Ten weeks into the 2009 NFL season is all it took for a team to show interest in former Denver Broncos Coach Mike Shanahan.
Only a day after the Buffalo Bills fired Coach Dick Jauron, ESPN.com reports the Bills have contacted Shanahan and are arranging a meeting with the two-time Super Bowl champion coach. ESPN.com's Adam Schefter, who covered the Broncos for several years at the Rocky Mountain News and The Denver Post, reported Shanahan is willing to listen to Bills officials. Schefter also wrote a 1999 book with Shanahan, "Think Like a Champion: Building Success One Victory at a Time."
NFL.com reports the Bills have denied they have set up a meeting with Shanahan. Bills chief operating officer/general manager Russ Brandon told NFL.com's Vic Carucci he has no meeting scheduled with Shanahan. Brandon named defensive coordinator Perry Fewell the interim head coach.
Shanahan had a 138-86 record (.616 winning percentage) in 14 seasons with the Broncos, including seven playoff appearances and back-to-back Super Bowl titles after the 1998 and '99 seasons.
Shanahan, who also coached less than two seasons for the Los Angeles Raiders (1988-89, 8-12 record), has been called an offensive mastermind. But, after John Elway retired after the second Super Bowl victory, Shanahan's Broncos won only one playoff game in four appearances in his final 10 seasons in Denver. Shanahan's detractors claimed he wasn't quite the mastermind after Elway retired and running back Terrell Davis was forced to retire because of a career-ending injury.
Shanahan's final three seasons netted a 24-24 showing and no playoff appearances. Still, his firing in December of 2008 was somewhat surprising since he had three years left on $21 million contract. Broncos owner Pat Bowlen had said Shanahan -- a friend of Bowlen's -- was his coach for life.
Since his firing, Shanahan was linked to several job openings, including Cleveland and Kansas City. reports on both turned out inaccurate. Earlier this week, one of Denver's meathead radio talk-show yakkers even surmised that if the University of Colorado fired Coach Dan Hawkins, it would hire Shanahan's son, Kyle, who is the Houston Texans offensive coordinator. Even more asinine the same talk-show host said Kyle would hire his dad as the CU offensive coordinator.
The Bills are 3-6 and the offense has been inept all season, scoring just 140 points (15.6 average). Only St. Louis (100), Oakland (88) and Cleveland (78) have scored less points than Buffalo. Fewell announced Wednesday he is benching quarterback Trent Edwards and replacing him with Ryan Fitzpatrick.

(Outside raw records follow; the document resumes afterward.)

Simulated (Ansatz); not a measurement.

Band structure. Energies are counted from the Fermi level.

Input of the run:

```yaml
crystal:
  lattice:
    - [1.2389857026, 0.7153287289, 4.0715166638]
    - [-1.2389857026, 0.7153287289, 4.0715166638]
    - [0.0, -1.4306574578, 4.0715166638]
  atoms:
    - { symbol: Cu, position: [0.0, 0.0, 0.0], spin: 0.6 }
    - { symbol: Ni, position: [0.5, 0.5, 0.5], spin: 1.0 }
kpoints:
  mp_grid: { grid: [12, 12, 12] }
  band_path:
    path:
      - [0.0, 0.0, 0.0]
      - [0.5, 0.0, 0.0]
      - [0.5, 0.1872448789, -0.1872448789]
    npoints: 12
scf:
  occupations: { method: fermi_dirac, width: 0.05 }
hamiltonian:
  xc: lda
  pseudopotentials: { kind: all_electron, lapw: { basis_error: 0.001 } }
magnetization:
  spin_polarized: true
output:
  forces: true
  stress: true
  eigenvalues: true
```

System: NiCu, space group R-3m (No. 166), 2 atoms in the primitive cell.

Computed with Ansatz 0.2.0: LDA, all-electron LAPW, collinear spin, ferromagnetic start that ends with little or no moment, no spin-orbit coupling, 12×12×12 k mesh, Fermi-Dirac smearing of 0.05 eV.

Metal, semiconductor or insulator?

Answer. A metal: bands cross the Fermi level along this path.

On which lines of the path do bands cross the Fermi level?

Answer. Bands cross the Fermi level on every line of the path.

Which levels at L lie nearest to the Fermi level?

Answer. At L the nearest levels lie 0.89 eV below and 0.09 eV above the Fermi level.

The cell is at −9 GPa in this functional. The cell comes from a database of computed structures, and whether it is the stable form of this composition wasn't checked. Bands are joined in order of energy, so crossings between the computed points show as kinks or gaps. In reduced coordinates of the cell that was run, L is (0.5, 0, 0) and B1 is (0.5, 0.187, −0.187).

Other possible candidates for the Bills job: former Saints and Rams Coach Jim Haslett, New York Giants coordinator Kevin Gilbride and Marc Trestman, head coach of the Canadian Football League's Montreal Alouettes. Hiring a CFL coach would be a blast to the past -- the Bills hired Marv Levy away from a CFL team. Levy led the Bills to four Super Bowl appearances.